No matter how much preparation you do, becoming the owner of a new car can be chaotic and confusing. From pricing, to makes and models, shopping for your next motor can give you tunnel vision. After all, there’s a lot to consider when making such an investment. Something that is often forgotten until the very end is what seals the deal; payment options.
It’s not as simple as paying by card or cash. Ultimately, the payment option you choose can affect everything about you purchase; from how soon you can pick up your car right down to the pricing of it. Some methods have their own perks depending on the customers financial state, so it’s important you pick the best option for you. Below are a few listed!
A Personal Loan
Taking out a personal loan is one of the most effective methods of payment for a new car owner. You greatly boost the chances of securing a decent loan if you have a good credit history. Furthermore, the process is easy to follow, and in the end can get you behind the wheel in no time.

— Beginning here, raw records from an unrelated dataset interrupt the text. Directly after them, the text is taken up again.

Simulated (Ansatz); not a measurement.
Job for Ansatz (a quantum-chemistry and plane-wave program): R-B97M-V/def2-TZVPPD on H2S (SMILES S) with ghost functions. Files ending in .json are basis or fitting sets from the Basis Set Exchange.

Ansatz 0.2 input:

However, the smaller the fee you borrow, the higher the interest rate will soar. When trying to work out how much interest rate is required or any other details, the AA car finance calculator can help you determine the best deals for you. Ultimately, no matter what route you take to securing your new car, it’s best to be informed first.
Paying by Credit Card
One of the cheapest solutions in securing your car, paying by card is also a rare but effective situation to be in. The process follows a direct debit scheme and allows you to instantly own the car. Moreover, you also get further consumer protection if you pay over a certain threshold (between £100 and £30,000), lending an additional benefit.
However, not all dealerships accept credit cards, especially if you have a poor credit history. Some may only allow you to pay a fixed sum, and then expect you to make up the rest of the payment via other means. In the end, paying by card is a rare occurrence, but one that can suit many kinds of consumer.
Cash and Savings
Obviously, one way to eliminate interest rates all together is to pay for the car yourself. Of course, you shouldn’t spend what you cannot afford, so only part with your hard-earned cash if you have money leftover and no further spending plans. If it’s well within your financial means, then you should try and own the car straight away.
Paying upfront, while difficult for most, erases a lot of further hassle in the future. In this scenario, you are also able to sell your car quick if the need arises. Put simply, the more you spend on your car, the more control you have in your ownership.